So that's David telling this, that Joseph going in was all God's plan. Joseph being in shackles was God's plan. Joseph being in this all was what? God testing him with the word he had committed to him. And that was the dream. That's the cloud, OK? So now we're backing up a little bit. Because Joseph is a little kid. And his dad, Jacob, is telling him about the dream that changed everything for him. The God dream for Jacob was the day that God taught Jacob how heaven works. It was a dream of a ladder, a ladder from heaven to Earth, not the other way around. And that dream was when God showed him and spoke to him clearly, you can have a relationship with me. Because of what I have said. And because of who I am. And it's not based on you. In fact, God chose to come to Jacob, Joseph's father, on the worst day of his life, when he had run, and cheated, and lied. And he had no one who was willing to help him. And on that day God said, I choose you. I love you. I'm for you. You're still a part of my family. And he showed him this is how heaven works. Heaven works not by us working our way to God.

How many church services have you gone to? How many verses have you memorized? Ooh, God is so tickled pink by your goodness. Well, you better go through that ten commandment list one more time, bro. Because I swear to God, you are in huge trouble if you have fallen short. That is not how heaven works. Jacob learned that's religion. Good luck ever being able to do that. By the deeds of the law no one shall be justified. But thanks be to God that he sent His ladder down. And his ladder's name is Jesus. And Jesus said, I have come down from Heaven. I'm the ladder from heaven. The angels ascend and descend upon me. And if anyone comes to me, they can come to the Father. If anyone comes to me, they can be made whole. They can be made right.

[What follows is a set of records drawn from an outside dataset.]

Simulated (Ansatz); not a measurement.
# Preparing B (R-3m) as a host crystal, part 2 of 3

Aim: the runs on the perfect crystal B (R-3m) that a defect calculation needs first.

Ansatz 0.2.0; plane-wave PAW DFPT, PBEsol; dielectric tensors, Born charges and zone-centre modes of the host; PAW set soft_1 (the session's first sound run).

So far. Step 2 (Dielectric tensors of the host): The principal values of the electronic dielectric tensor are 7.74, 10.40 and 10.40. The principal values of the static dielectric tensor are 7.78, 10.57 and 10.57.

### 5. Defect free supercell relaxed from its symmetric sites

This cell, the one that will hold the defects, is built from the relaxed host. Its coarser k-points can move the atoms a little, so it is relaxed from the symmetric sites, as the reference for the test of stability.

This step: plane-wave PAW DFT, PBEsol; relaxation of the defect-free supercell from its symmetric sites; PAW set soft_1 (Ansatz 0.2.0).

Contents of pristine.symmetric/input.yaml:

So Jacob was being told, here's how heaven works. And that dream he taught to his boys. That story of God working through their family, this was all a part of Joseph's life. So Joseph began to see God clearly. Joseph began to trust God. And he too had dreams. God gave a calling to him. We all have individual callings. And the dream, the cloud, the head in the clouds for Joseph came specifically when, as following God, God showed him you're supposed to be a leader. You're meant to lead. It's very clear that you're a leader of men. And one night he falls asleep. And he has this dream. And he sees in the dream his brothers, who are all older than him, his older brothers, his 10 older brothers, all being subservient to him. And in the dream they're all working in the field. And there are sheaves of wheat, like Fantasia, all come to life and start like marching over to his like sheaf of wheat, and bows down and gives obeisance to it, like it was in a military parade of some sort. And so Joseph kind of wakes up like, wow, I've got my calling. I've got my dream. I'm meant to lead. I'm meant to be in charge. This is what God has destined me for.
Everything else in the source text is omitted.